Multiple Db support

psiinon

unread,

Jan 6, 2015, 8:22:57 AM1/6/15

to zaproxy...@googlegroups.com

OK, so 2.4.0 isnt quite out yet, but I have started working on post 2.4 features.

And the first major change I’m looking at making is multiple database support (Issue 321).

As you probably all know, ZAP is a fork of Paros which was very much a desktop tool.

As such the HSQLDB it used was a good choice as its lightweight and doesnt require any maintenance.

ZAP is now being used in many different environments, and for some of those we need a much more robust way of storing data.

So this enhancement is to change ZAP so that it can support more than just HSQLDB.

The requirements I’ve identified are:

It should be relatively easy to support any SQL Db
At least HSQLDB and MySQL/MariaDB should be supported
All ‘old’ sessions (ie created by previous versions of ZAP) should still be usable
A zero config db (such as HSQLDB) should be the default ‘out of the box’
Performance should not be impacted
We should attempt to minimize the number of extra jars we depend on
Code changes should be minimized and isolated as much as possible
Add-ons should be able to add their own tables in a clean and supportable way (ie cleaner than now;)

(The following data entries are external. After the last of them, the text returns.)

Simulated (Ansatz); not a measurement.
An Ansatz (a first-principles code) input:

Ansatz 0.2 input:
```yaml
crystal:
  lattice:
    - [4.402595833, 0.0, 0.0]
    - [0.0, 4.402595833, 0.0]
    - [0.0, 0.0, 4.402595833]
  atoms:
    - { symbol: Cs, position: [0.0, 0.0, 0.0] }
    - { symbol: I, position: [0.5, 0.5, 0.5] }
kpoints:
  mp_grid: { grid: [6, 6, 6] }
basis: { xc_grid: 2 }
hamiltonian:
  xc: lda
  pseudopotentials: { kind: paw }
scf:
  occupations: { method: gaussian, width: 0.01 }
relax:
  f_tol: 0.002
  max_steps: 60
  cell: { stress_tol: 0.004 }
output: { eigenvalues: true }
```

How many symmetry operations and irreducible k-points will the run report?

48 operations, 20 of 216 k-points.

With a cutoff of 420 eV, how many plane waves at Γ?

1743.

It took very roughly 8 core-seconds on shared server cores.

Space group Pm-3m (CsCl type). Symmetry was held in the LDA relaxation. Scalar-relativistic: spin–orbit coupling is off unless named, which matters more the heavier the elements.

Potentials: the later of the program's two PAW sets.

My initial thoughts were to use something like Hibernate (which I’ve used before) but I’m now not so sure.

The db access is pretty isolated, and we already have POJOs that represent the data in the tables.

Our biggest need is to make our code independent of a specific flavour or SQL, and Hibernate feels like a very heavyweight solution to that.

I’ve also looked at options like MyBatis, but it looks like that actually requires you to write different SQL statements for each SQL variant anyway!

So I’m now thinking that the easiest and most maintainable option might be to just use property files for the SQL statements, so we would have things like:

hsqldb.properties:

history.read = SELECT TOP 1 * FROM HISTORY WHERE {0} = ?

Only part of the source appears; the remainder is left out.